Big shift or incremental change?

What’s better: a big shift or incremental change? This was the rhetorical question posed by my colleague Martin Routledge (of In Control and Think Local, Act Personal) as part of a recent discussion about the Care Bill.

It’s apposite, because the Care Bill attempts some big shifts, particularly in the kinds of work which interests us most, which is the shift from thinking about individuals in isolation, to thinking about community development, and from thinking only about people’s needs (identifying those needs and meeting them), to thinking also about people’s strengths, skills and potential.

Incremental change is safer. It takes fewer risks, it builds slowly on what appears to work and there is less obviously someone to blame if it all goes horribly wrong. Big shifts like legislation change or rolling out a whole new service at a national level (I’m thinking of the hundreds of millions which was put into a national short breaks programme for disabled children and their families a few years ago, for instance) offer the possibility of speeding things up, but can also be blunter and risks bigger unintended consequences, or dashed hopes.

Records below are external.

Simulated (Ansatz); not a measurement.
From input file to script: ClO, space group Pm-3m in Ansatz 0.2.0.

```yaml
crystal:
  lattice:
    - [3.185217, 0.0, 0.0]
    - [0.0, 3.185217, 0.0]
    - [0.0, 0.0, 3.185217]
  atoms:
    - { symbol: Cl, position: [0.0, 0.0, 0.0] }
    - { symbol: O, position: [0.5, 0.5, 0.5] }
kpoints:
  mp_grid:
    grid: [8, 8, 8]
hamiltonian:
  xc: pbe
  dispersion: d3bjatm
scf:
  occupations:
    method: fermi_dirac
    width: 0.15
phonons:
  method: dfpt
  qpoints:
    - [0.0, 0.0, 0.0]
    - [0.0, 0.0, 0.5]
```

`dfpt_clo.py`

Personal budgets were a big shift in many ways. Giving people control of the money being spent on their care was completely transformational for some people and should remain, as the Bill sets out, a clear legal entitlement. It disrupted expectations and assumptions in a very positive way and helped thousands to become equal citizens. But there are also areas where Direct Payments and personal budgets were used as justification for resource cuts and there are examples of planners abandoning their role in shaping care provision, in the mistaken belief that ‘the market will provide’, as well as lots of other poor or perverse implementations of a great idea.

The Care Bill offers the possibility of thinking about “strengths-based” or “asset-based” approaches (which look for skills and potential, not just for needs) being embedded in ‘the system’ for the first time. The first clause of the Bill says that social care will be reframed around the goal of promoting well-being for people, including their roles as family members and active citizens. The Bill also recognises and supports family carers as co-producers of care for the first time.

But the gap between the intentions and the reality for lots of people is widening. Someone who is denied basic social care by their council is unlikely to be excited by the council supporting them to consider their assets. Even setting aside the massive cuts to services, the culture of social care is one in which treating people as equal partners, as experts, is far from the norm. So the introduction of new terms in the Bill will in some areas simply generate new excuses for inadequate service offers.

And yet, the risks which we are poorest at understanding are not the risks of change, but the risks of maintaining the status quo. The Bill sets out the beginnings of a set of expectations which citizens may one day be able to draw on to demand to be treated as equals, as expert partners and collaborators, not as supplicants. There are a hundred things which could  – and will in some places – prevent or distort that shift. But we live in a time where incremental improvements, won through rising public service budgets, are turning into incremental losses. It’s hard to see how we can achieve anything better within the current system than a diminishing ratio of resources to needs. The pace at which the welfare state and the social contract which we have grown up with are being chipped away is accelerating. I’m not sure we have any alternative to staking what we have on the big shifts implied by the Bill, however incomplete and risky they seem now, and then sharing the responsibility to make them work.